Materials and Methods
Brown, black and yellow tiger nuts were bought from open North bank market Makurdi, Benue State, Nigeria and identifications made at Department of Agronomy, Federal University of Agriculture, Makurdi (Fig. 1).
Normal n-hexane, a non-polar solvent according to AOAC Internatoinal (2012) method was used to extract tiger nut oil from the resulting flour. Flour samples (105.0 g sample A, 105.0 g for sample B and 105.0 g for sample C) were used for tiger nut oil extraction using soxhlet extractor (Fig. 2; Adejuyitan, 2011). The lipid was extracted for 5 h. with a 500 mL volumetric flask containing the solvent, which was heated with an electric heater at 70°C. Solvent extracts were evaporated off using rotary evaporator and later oil was oven dried at 105°C for 1 h and stored in bottles to be analysis (Fig. 3).
Moisture content was determined by the AOAC Official method, AOAC Internatilnal (2010). Dried and weighed moisture dishes were added 5 g of tiger nut oil repecively. This was heated in an oven Memmert at 105°C for 1 h, then cooled in a desiccator containing phosphorus peroxide and then weighed. This was repeated until a constant weight was obtained.
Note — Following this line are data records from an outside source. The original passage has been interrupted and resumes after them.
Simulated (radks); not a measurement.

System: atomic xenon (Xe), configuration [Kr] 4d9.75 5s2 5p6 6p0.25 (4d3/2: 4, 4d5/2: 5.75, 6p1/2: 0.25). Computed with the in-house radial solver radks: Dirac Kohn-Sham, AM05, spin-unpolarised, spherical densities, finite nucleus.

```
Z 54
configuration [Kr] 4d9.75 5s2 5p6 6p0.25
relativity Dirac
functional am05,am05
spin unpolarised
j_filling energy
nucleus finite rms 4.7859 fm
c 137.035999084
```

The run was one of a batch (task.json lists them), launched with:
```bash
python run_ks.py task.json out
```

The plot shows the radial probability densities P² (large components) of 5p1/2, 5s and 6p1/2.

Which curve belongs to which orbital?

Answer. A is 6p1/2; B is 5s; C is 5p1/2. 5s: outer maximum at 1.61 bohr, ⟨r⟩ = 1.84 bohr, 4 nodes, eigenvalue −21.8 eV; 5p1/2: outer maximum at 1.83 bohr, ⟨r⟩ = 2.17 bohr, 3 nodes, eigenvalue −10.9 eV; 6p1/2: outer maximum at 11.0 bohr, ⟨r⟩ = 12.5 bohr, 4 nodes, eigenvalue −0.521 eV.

Ws=weight of moisture dish+sample
Wh=weight of moisture dish+sample after heating
Wt=weight of tare/moisture dish
The method described by Benchamaporn et al. (2009) was used. Fifty milligram oil sample was accurately weighed into a twenty-five milliliter volumetric flask and dissolved in a small volume of 1-butanol and made up to volume with 1-butanol. 0.5 mL of the oil sample was transferred to a dry test tube and 5 mL of thiobarbituric acid (TBA) reagent solution (0.2883G/100 ml of 90% glacial acetic acid) added. The test tube was closed with a ground-glass stopper, mixed thoroughly and placed in a thermostatic bath at 95°C. After 120 min, the tube was removed from the thermostatic bath and cooled under running tap water for 10 min until it reaches room temperature. The absorbance of the reaction solution was measured at 530 nm using distilled water in the reference cuvette. A blank was also prepared and read. The result was calculated using the equation below:
A=absorbance of the test solution
B=absorbance of the reagent blank
m=the weight (g) of the test sample
The AOAC (2012) method was adopted. Oil sample (2.0 g) was accurately weighed into a conical flask, and dissolved in a solvent mixture containing 12 mL chloroform and 18 ml glacial acetic acid. To the solution 0.5 ml of a saturated aqueous potassium iodide solution were added. The flask was stoppered and allowed to stand for 1 min. Thirty milliliters of water were added and the solution was titrated with 0.1 M sodium thiosulphate solution until the yellow colour gone. Starch solution (0.5 mL) was introduced and titration continued with the reagent added slowly until the blue-black colour disappeared. During titration, the flask was continuously and vigorously shaken to transfer the liberated iodine from the chloroform layer to the aqueous layer. A blank titration was also performed, and the peroxide value was obtained from the formula (Sadoudi and Ali, 2017):
V=volume of Na2S2O2 solution used for the sample test
V0=volume of Na2S2O2 solution used for the blank test
N=normality of Na2S2O2 solution
m=weight of the oil sample taken
Into dry beaker was measured 2 g of pre-heated oil to 50°C and re-measured. Aliquots of ethanol were added to the oil to completely free the fatty acids. The ethanol-oil mixture was then titrated with 0.1N NaOH using phenolphthalein indicator. The volume (V) of NaOH required to produce the first permanent pink colour was recorded to evaluate free fatty acid (FFA) content of the oil from the formula (AOAC International, 2012).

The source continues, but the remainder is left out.